What is the Certificate of Incorporation?

The first step to incorporate a technology startup is to prepare and file the Certificate of Incorporation with the Secretary of State. Think of it like the birth certificate of the company and the beginning of the life of the startup. Don’t be confused with synonymous terminology — in Delaware this document is called the Certificate of Incorporation but in California it is called the Articles of Incorporation. It’s the same thing.

Different states have varying requirements in the Certificate of Incorporation, and certain statutory provisions can be varied only if specifically stated in the Certificate of Incorporation, but it will usually include at least the following:

1. Name of the corporation. In Delaware, the name must include one of the following words: association, company, corporation, club, foundation, fund, incorporated, institute, society, union, syndicate or limited (or the abbreviations).

SPEEDBUMP: Don’t forget to think about trademark infringement when picking a name. It is important to understand that name availability doesn’t necessarily mean that the trademark rights are not owned by someone else. When picking a name for my startups, I always suggest conducting a quick trademark search on the USPTO website (or go hire an intellectual property attorney to do it for you) and confirm availability of the domain name.

2. Purposes and powers of corporation. Pretty simple. . . don’t do anything illegal. The Certificate of Incorporation will usually state that the startup is “engaging in any lawful activity for which corporations can be organized in this state.” Startups should stay with this standard language and keep the purposes of the corporation as broad as possible. Most states do not require a specific purpose. The only time an issue has come up with this provision in the Certificate of Incorporation is with startups that are extremely passionate about “triple bottom line” (i.e. people, planet and profit) and want to insert some language in the purposes provision. These companies should still try and keep the language as broad as possible to avoid inadvertently violating the Certificate of Incorporation.

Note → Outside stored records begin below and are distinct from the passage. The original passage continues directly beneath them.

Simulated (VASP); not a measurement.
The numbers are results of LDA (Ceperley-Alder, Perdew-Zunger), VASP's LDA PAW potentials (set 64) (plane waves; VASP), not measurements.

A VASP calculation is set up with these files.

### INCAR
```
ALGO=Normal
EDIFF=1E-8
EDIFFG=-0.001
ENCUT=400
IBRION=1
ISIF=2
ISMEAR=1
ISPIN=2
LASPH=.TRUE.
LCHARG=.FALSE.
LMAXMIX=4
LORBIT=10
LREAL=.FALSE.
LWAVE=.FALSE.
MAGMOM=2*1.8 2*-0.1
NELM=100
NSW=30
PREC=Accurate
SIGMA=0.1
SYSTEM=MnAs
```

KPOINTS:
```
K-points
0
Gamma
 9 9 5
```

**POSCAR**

3. Authorized number & classes of shares. The Certificate should also include the total number of shares of Common Stock that may be issued by the company. If the startup brings on investors later in the game, the investors will usually be issued Preferred Stock and the Certificate of Incorporation will be amended accordingly. However, to start out, most startups simply authorize a certain number of shares of Common Stock.

4. Par value. This might be one of the most misunderstood concepts (next to vesting for options vs. vesting for founders’ shares) because it is a fairly archaic term. For most states, the concept of par value is generally irrelevant. In fact, most states don’t require a par value anymore. Some founders incorrectly assume that the par value is equivalent to the fair market value of the shares.

SPEEDBUMP: For startups incorporated in Delaware it is very important to have a par value associated with your shares. The corporate tax implications could be pretty bad if you do not have a stated par value. The reason is that Delaware has an alternative method of computing tax that will significantly lower the tax bill by using a calculation based on the stated par value of the shares.

5. Name and address of resident agent. Most startups use a third party agent for service of process to receive any legal notices.

6. Indemnification. The Certificate of Incorporation will also include a provision indemnifying directors, employees, officers and other agents. An indemnification is essentially an insurance policy whereby the startup agrees to reimburse the directors, employees and officers for any loss they incur associated with their employment.

Finally, one last principle to understand is that any amendment to the Certificate of Incorporation requires board AND stockholder approval. This might seem obvious but it is very important to keep in mind because it means changes to any rights, preferences or privileges that are included in the Certificate of Incorporation will require stockholder and board approval. This is the reason why some investors want certain protective provisions to be included in the Certificate of Incorporation instead of some other contractual agreement between the parties. It can provide the investor a higher level of comfort and certainty.

Timeframe. At the time of writing this post, Delaware has been turning around filings in 2 to 3 business days, but California is taking 6 to 8 weeks. However, California does have rush fees for a few hundred dollars.